The effect of pollution on working hours, 10 years past exposure, is negative but statistically significant only at the 10% level. Although the pollution level is a unit-less index that makes interpreting the magnitude of the coefficient difficult, a standardized estimate implies that a standard deviation increase in pollution results in about 0.52 h decrease in labor supply. To further investigate the channel that this effect works through, we estimate a similar equation where we control for the general health of respondents. These results are presented in column 3 of Table 2. General health status (GHS) is a self-reported measure that aggregates the overall level of health. Respondents were given four choices of answers to describe their general health: unhealthy, somewhat unhealthy, somewhat healthy, and healthy. For this paper, we coded a dummy variable equal to 1 if respondents chose unhealthy or somewhat unhealthy, and 0 otherwise. GHS has been found to be a good proxy and predictor for future health (see Burstrom and Fredlund 2001, Idler and Benyamini 1997, or van Doorslaer and Gerdtham 2003). Controlling for GHS in our main specification renders the effect of pollution insignificant, which proves that own health is the main channel through which pollution negatively affects the labor supply in the long term. This fact is consistent with the findings of Kim et al. (2016) who find that air pollution affects health negatively, and these effects persist in the long term. Note that three respondents do not have information on GHS and were dropped from the regression that includes GHS. Re-estimating the first equation without including these three individuals results in virtually identical estimates.

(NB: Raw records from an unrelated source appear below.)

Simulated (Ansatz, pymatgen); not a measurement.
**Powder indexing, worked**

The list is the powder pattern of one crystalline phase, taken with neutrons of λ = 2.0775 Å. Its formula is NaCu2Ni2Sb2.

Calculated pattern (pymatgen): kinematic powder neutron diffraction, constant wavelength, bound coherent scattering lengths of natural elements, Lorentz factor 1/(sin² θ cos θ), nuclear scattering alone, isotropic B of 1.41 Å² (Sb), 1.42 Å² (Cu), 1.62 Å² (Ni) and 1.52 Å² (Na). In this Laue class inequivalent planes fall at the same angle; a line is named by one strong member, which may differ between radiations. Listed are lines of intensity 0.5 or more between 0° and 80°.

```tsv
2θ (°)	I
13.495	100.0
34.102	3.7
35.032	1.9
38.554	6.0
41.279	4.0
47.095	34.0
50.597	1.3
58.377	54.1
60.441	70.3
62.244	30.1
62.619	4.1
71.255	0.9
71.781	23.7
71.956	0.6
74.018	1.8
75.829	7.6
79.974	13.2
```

We are also interested in studying whether the negative effects of pollution on labor supply decrease over time. We estimate a similar model where we replace the dependent variable working hours with its year 2000 level. We use the same set of control variables and again drop those observations that are likely mis-measured. The results are presented in column 4 of Table 2.

The effect of pollution on hours worked is negative, statistically significant, and larger in magnitude than the long-term effect. The standardized coefficient implies that a one standard deviation increase in pollution results in a decrease of 0.99 h in labor supply. This is consistent with the hypothesis that the negative effects of pollution are mitigated by the passage of time. The medium-term effects 3 years post exposure are approximately double in magnitude when compared to the long-term effects. Even more importantly, the medium-term effects do not disappear when controlling for health (column 5 of Table 2), which suggests there are additional channels other than health that can cause diminishing labor supply in the presence of air pollution. Again, two respondents do not have GHS information and were dropped from the sample, without affecting the overall results of the estimation.

One possible explanation for reduced labor supply outside of the own-health channel is caregiving. Aragon et al. (2016) find that moderate levels of pollution do not have direct effects on labor supply, but they do have indirect effects in households with children and elderly, where working adults take time off from work to care for these dependents. In order to investigate this hypothesis, we disaggregate the sample into two subsamples: households with dependents and households without dependents. We considered all children 16 or younger as dependents. The results are presented in Table 3.

Table 3 Medium-term regression results—sub-sample analysis (Dependent variable: working hours per week in 2000)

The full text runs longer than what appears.